WO2007057832A2

WO2007057832A2 - Vector shuffle unit

Info

Publication number: WO2007057832A2
Application number: PCT/IB2006/054214
Authority: WO
Inventors: David E. Leane; Jean-Paul C. F. H. Smeets; Willem E. H. Kloosterhuis
Original assignee: Nxp B.V.
Priority date: 2005-11-15
Filing date: 2006-11-13
Publication date: 2007-05-24
Also published as: TW200811705A; WO2007057832A3

Abstract

A vector shuffle unit (50) comprises a number of base multiplexer units (mux0, muxl, mux2, mux3), which are connected to an output multiplexer (11). The vector shuffle unit (50) can be configured to shuffle a vector having any one of a number of different element sizes (for example 8, 16 and 32 bit element sizes). A power saving circuit (15) is provided for reducing the power consumption in the base multiplexer units muxl, mux2 and mux3, by masking the inputs to these multiplexer units when performing shuffle operations on certain element sizes. For example, no masking is required for mux0 as it is always needed for each of the 8, 16 and 32 bit element sizes. Multiplexer units muxl and mux3 are only used for 8 bit elements and can be masked together as they are always used together. Mux2 is only used for 8 and 16 bit elements and requires its own power saving circuitry.

Description

Data processing apparatus and method

The invention relates to a data processing apparatus and method, and in particular to a data processing apparatus and method having power reduction when processing vectors.

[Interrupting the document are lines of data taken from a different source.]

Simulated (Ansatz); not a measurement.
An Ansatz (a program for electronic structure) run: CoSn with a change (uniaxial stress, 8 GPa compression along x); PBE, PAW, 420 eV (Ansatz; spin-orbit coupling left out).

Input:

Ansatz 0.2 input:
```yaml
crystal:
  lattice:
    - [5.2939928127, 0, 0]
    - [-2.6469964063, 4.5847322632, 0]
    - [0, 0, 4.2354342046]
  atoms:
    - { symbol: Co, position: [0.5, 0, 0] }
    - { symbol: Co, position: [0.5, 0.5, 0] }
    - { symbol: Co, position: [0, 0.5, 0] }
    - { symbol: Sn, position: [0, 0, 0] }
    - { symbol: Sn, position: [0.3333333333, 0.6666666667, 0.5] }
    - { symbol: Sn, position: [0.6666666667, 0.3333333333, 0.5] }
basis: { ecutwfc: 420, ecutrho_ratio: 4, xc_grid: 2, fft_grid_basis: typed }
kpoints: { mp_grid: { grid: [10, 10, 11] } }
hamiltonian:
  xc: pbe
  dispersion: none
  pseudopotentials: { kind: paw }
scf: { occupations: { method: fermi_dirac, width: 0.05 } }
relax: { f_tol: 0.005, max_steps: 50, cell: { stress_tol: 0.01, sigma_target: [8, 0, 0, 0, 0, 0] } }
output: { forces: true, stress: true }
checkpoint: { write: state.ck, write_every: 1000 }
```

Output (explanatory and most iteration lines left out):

The invention further relates to a device, such as a mobile phone, PDA or alike, comprising such data processing apparatus.

Power efficiency for processor based equipment is becoming increasingly important. A number of techniques have been used to reduce power usage. These include designing the processor's circuitry to use less power, or designing the processor in a manner which allows power usage to be managed. Also, for a given processor architecture, power consumption can be saved by optimizing its programming.

The mapping of several similar operations onto one piece of hardware is quite common in the area of processor design. This often means that the result is sub-optimal for each of the specific operations. Therefore, the mapping of several operations onto one piece of hardware tends to result in higher power dissipation per operation when compared to dedicated circuitry being provided for each specific operation.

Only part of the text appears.